Tate points out that Apple still won’t approve Pulitzer-winning political cartoonist Mark Fiore’s Tiger Woods app:

But that doesn’t appear to be true: MSNBC cartoonist Mark Fiore’s app of Tiger Woods cartoons is still banned after being rejected in late April, after Fiore’s app was reinstated and after Apple supposedly changed the ridicule policy, which was cited by Apple in its rejection letter to Fiore.

Here’s the broader point:

No, Jobs’ issue seems to be thinking Apple can and should write the moral code for the tens of millions of global iPhone and iPad customers, who hail from a hugely diverse array of backgrounds. To the extent those customers do share values, it’s that they tend to pride themselves on their tolerance for how other people express themselves, and on how eclectic and unpredictable their own tastes are. Shackling them to a sadly homogenized digital marketplace built around Jobs’ personal tastes — grossly violent movies are OK, line-drawings of breasts in the 17-years-and-older section are verboten — seems to fly in the face of the CEO’s professional responsibilities. Both commercial and, yes, moral.

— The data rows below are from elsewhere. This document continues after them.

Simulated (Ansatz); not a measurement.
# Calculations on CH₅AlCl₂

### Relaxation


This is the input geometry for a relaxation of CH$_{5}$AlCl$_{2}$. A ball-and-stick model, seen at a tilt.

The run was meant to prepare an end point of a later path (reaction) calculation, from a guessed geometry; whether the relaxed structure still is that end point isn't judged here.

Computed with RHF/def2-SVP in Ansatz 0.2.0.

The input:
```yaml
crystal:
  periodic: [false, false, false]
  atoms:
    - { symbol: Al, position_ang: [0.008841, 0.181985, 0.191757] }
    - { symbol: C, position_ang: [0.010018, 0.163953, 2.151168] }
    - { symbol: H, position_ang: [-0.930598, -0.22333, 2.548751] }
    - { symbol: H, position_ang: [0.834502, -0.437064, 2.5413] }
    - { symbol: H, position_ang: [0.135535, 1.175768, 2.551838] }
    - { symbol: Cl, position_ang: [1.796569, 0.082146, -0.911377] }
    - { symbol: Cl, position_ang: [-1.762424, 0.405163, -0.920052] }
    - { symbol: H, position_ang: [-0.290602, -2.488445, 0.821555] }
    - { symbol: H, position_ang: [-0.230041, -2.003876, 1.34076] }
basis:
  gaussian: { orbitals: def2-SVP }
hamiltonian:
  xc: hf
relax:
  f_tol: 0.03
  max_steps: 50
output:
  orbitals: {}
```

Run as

Wall Street Journal columnist Jason Zweig writes about Dow 10,000, which is something of an evergreen financial-press story:

Last week, the Dow Jones Industrial Average rose above 10000—again. Since March 16, 1999, when it first touched 10000 in intraday trading, the Dow has bounced over that threshold and back 63 times. This Friday, the index closed 219.6 points below where it stood exactly 11 years ago.

But not really. Dow “10,000” today is more like Dow 7,641, when you take inflation into account. As Zweig’s colleague E.S. Browning wrote earlier this year:

Controlling for inflation takes extra work and makes stock gains look punier, so it is easy to see why stock analysts almost never do it. The media almost never do it either.

Ain’t that the truth. Weirdly, Zweig brings up inflation to talk about an old bear market:

Of course, financial history doesn’t repeat itself—and even when it rhymes, the sounds can be almost unrecognizable. Inflation, at roughly 7% annually, was much higher from 1966 to 1982 than it is today, devouring all the return on stocks.

But he doesn’t note inflation’s effect on Dow 10,000 itself.

For more on this, see The Real Dow, The Really Real S&P 500, and The Press Misleads on a Gold “Record.”

— Here’s an interesting datapoint from Zweig’s column:

And during the 1970s, according to an analysis for The Wall Street Journal by Wharton Research Data Services at the University of Pennsylvania, the Dow captured only about 15% of the total value of U.S. stocks, versus 30% today.

In other words, the biggest thirty or so corporations in America are capturing twice as much of the value in equity markets as they were four decades ago.

It’s not just the banks, of course, that have gotten a bad case of gigantism. Not surprisingly, that coincides with outsized gains in corporate power, in income concentrations at the top, and in the power of capital relative to labor.

Ryan Chittum is a former Wall Street Journal reporter, and deputy editor of The Audit, CJR’s business section. If you see notable business journalism, give him a heads-up at rc2538@columbia.edu. Follow him on Twitter at @ryanchittum.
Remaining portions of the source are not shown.